Consider the Hilbert space $l_2$ with an equivalent norm
$$\Vert x \Vert = \max \{2 \Vert x \Vert_1, \Vert x \Vert_2 \},$$
where $\Vert x \Vert_1 =( \sum_{n=2}^\infty x_n^2 )^{\frac{1}{2}}$ and $\Vert x \Vert_2 = ( \sum_{n=1}^\infty x_n^2 )^{\frac{1}{2}}$, for $(x_n)_{n \geq 1} \in l_2$.
The unit ball with respect to norm $\Vert \cdot \Vert$ is $B_{\Vert \cdot \Vert}= Y \cap B_{(l_2, \Vert \cdot \Vert_2)}$, where $Y=\{x \in l_2 : \sum_{n=2}^\infty x_n^2 \leq \frac{1}{4} \}$. Then $(l_2, \Vert \cdot \Vert)$ has property (H) ( here, property (H) means the weak and norm convergence coincides on the unit sphere). Now, I need to find whether the dual of the above norm satisfies property (H).

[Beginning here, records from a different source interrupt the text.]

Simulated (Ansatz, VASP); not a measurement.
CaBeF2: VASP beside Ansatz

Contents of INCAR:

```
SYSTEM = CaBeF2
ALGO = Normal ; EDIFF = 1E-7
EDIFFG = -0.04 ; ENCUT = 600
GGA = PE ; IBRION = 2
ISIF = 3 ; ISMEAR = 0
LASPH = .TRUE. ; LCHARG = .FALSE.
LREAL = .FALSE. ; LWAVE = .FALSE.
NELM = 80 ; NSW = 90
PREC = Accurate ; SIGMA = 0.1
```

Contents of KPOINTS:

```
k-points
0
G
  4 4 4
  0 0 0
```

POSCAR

My approach: First, I took $f_n=e_1+e_n$ and $f=e_1$. Then for $x=e_1 $, $f(x)=f_n(x)=1$. Also, $f \in S_{X^*}$; but $f_n \not \in S_{X^*}$, so the example fails to verify property (H) on the dual space. Next, I tried to prove that the dual has property (H). I took $f_n$ and $f$ on the dual sphere such that $f_n \xrightarrow{w} f$. We need to show: $\Vert f_n - f \Vert \to 0$. But I cannot understand how I can visualise this on the dual space. Kindly guide me.